UN court to rule in Italy-Germany Nazi claims row
1st February 2012, 0 comments
The UN's highest court will rule Friday on a German request to order Italy to stop its courts from admitting compensation claims for Nazi war crimes.
International Criminal Court judge president Hisashi Owada will read the decision at 0900 GMT at the court's headquarters in The Hague, the ICJ said in a statement.
The two European Union members have been waging a legal battle since December 2008, when Germany filed an application before the court.
Berlin said that by permitting claims for abuses that occurred between September 1943 and May 1945, Italy "failed to respect the jurisdictional immunity" that modern-day Germany enjoys under international law.

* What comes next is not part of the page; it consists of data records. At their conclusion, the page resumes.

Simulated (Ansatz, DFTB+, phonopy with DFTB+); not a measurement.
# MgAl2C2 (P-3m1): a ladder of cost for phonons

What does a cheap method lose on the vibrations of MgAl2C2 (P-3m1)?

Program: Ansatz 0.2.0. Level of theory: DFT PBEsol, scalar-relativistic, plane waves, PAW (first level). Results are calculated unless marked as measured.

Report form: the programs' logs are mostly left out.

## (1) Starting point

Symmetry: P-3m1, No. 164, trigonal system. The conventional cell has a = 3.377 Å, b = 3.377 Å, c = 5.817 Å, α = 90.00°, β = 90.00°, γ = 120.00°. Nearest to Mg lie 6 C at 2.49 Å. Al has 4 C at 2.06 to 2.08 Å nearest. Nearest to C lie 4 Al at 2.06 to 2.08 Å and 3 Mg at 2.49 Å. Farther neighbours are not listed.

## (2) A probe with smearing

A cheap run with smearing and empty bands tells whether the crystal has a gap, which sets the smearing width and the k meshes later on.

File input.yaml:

The cases relate to compensation claims for deportations of Italians and other acts by Third Reich troops during World War II after Germany's former Axis partner switched sides and joined the Allies in September 1943.
Last year, Germany's lawyers told a 16-judge bench the "consequences would be severe" should Italian courts be allowed to continue hearing these war crimes claims.
Germany said it could put "all interstate peace settlements in jeopardy by allowing domestic courts to re-examine and reopen them", allowing plaintiffs to "shop around for the most favourable courts."
Italy on the other hand, said the cases were admissible as abuses committed by German troops amounted to "international crimes" which have precedence over state immunity.
This included the case of Luigi Ferrini, who was deported as a forced labourer to Germany in August 1944.
Ferrini claimed compensation from Germany in 1998, and a 2004 Italian Supreme Court decision in his favour started an avalanche of claims by relatives and widows of victims of Nazi war crimes.
There were now 80 cases pending with 500 plaintiffs, German lawyers told the court when the two countries argued their cases before ICJ judges in September.
Also before the ICJ as a non-party state is Greece, because of victims of a 1944 German massacre at Distomo, in which 218 people were killed.
Relatives of the victims of the Greek massacre refiled a case before Italian courts.
In 1997, a Greek court had ordered Germany to pay 28.6 million euros to the Distomo plaintiffs, but opposition from Berlin and the reluctance of Greek justice ministers meant the ruling was never enforced.
An Italian court, however, upheld the original ruling.
Established in 1945, the ICJ is the UN's highest judicial organ and settles disputes between states.